US-based snacks manufacturer Snyder's-Lance’s acquisition of Diamond Foods has inched closer to completion with the expiration of anti-trust approval waiting period.
According to the previously announced acquisition deal, Snyder's-Lance will take over all the issued and outstanding shares of common stock of Diamond Foods.
Snyder's Lance and Diamond Foods had filed Pre-Merger Notification and Report Forms as required by the Hart-Scott-Rodino Antitrust Improvements Act of 1976 with the US Federal Trade Commission.
The expiration of the waiting period satisfies one of the closing conditions required for the completion of the acquisition process. The transaction, however, is subject to other closing conditions, which include the approval of shareholders.
In October, Snyder's-Lance announced that it would acquire snack food and culinary nut company Diamond Foods for approximately $1.91bn, which includes $640m of debt.
The terms of the agreement state that on completion of the acquisition process, Diamond Foods stockholders will receive 0.775 Snyder's-Lance shares and $12.50 in cash for every Diamond Foods share.

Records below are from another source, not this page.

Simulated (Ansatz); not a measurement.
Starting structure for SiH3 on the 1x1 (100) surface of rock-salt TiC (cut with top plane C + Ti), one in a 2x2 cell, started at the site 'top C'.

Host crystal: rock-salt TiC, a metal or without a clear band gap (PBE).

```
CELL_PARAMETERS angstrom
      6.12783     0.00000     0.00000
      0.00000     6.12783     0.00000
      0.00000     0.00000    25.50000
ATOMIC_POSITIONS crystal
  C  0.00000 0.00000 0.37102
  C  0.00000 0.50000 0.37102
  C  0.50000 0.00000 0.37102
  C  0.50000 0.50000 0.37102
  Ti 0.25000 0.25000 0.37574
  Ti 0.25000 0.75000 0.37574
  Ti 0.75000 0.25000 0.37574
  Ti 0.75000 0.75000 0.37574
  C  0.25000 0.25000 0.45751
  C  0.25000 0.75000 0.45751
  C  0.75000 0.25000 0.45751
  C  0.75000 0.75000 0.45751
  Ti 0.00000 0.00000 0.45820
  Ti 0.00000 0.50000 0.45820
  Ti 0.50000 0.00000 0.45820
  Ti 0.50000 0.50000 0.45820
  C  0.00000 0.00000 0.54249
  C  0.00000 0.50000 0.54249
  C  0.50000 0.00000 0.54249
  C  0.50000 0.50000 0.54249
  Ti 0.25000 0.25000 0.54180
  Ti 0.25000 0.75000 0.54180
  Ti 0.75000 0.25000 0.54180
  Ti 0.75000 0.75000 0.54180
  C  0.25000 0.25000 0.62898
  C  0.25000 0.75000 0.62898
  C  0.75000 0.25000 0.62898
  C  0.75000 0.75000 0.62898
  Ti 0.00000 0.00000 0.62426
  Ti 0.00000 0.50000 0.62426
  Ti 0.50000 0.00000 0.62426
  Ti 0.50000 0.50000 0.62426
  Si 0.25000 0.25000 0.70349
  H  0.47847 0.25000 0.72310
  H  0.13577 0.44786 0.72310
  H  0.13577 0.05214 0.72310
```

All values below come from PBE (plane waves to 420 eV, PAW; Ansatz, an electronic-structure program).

The takeover deal, which is slated to be completed in early 2016, had been approved by the board of directors of both the companies.
The acquisition deal will help Snyder's-Lance to expand its business across the snacking segment and enhance its existing food channel presence.
The company expects this transaction can help it strengthen its Direct Store Delivery (DSD) network in the US and provide a platform for growth in the UK and across Europe.